Want your work to make a difference beyond your paycheck or a company’s bottom line? You can use science and strategic communication to make the world a better place.
Our lab members are committed to training the next generation of advocacy and public interest communication scholars, researchers, and practitioners to use science-based strategic communication for social change.

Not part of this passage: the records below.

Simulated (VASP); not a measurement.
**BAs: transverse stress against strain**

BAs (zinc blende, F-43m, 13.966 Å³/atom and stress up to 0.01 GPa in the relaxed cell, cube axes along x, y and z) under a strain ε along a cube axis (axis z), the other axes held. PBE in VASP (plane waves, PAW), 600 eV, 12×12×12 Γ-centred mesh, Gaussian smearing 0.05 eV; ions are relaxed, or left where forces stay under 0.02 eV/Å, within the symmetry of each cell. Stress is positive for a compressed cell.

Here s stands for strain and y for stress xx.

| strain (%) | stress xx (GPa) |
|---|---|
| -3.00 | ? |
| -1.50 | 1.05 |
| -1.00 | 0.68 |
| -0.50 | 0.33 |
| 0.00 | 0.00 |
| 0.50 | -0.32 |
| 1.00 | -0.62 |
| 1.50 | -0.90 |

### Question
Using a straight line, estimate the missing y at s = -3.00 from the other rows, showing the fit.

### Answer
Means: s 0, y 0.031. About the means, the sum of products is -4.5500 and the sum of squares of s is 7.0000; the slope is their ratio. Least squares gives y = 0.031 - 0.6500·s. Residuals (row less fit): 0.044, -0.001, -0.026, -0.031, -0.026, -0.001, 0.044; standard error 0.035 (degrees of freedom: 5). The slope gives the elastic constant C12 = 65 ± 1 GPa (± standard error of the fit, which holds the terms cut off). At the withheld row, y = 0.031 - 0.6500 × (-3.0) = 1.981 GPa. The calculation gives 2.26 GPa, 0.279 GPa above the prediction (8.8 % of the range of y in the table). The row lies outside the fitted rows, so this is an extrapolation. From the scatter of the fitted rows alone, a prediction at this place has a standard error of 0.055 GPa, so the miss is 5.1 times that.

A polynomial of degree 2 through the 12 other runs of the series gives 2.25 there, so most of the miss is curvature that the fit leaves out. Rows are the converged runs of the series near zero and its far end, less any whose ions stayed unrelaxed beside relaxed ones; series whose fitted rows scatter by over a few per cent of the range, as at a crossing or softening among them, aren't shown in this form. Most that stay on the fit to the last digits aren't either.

In 2018, we launched the nation’s first on-the-ground M.S.J. (master of science in journalism) in advocacy and public interest communication. In addition to grounding in journalism and strategic communication, ethics, and social science research methods, students obtain a graduate Area of Emphasis (AOE) in APIC through selecting courses such as public interest communication, advocacy communication, crisis emergency risk communication, audience development/engagement, and others.
What is APIC?
Advocacy and public interest communication (PIC) is an interdisciplinary emerging field linked to strategic mass communication. It merges theory and practice to examine the development, implementation, and evaluation of science-based strategic communication efforts to achieve publics’ attitudinal and/or behavioral changes regarding a public interest issue (i.e., a risk or problem that surpasses a particular organization’s or entity’s concerns). Put simply, advocacy and PIC engage science-based strategic communication to influence prosocial change.
What will this degree do?
Entering with a variety of backgrounds and career goals, students benefit from exploring theory and research regarding identifying audiences and appealing to their self-interests, developing proficiency in strategic use of digital and social media, pondering ethics of persuasion, understanding and applying science in communication, appreciating civic engagement, engaging in responsible advocacy in the marketplace of ideas, and taking social and entrepreneurial action.
With research-grounded discussions surrounding issues such as public health, terrorism, climate change, education, poverty, corporate social responsibility, social justice movements, public affairs, and more, the APIC curriculum exposes graduate students to diverse viewpoints of substantial meaning to society, and it challenges and enables them to become responsible change agents. Studies culminate in either an original research project (thesis) or a literature-grounded professional project to solve a real-world social problem.
The systematic study of APIC prepares and empowers students, whether they move on to earn doctoral degrees or research fellowships or seek professional communication careers ranging from government to corporate to nonprofit to grassroots social entrepreneurship.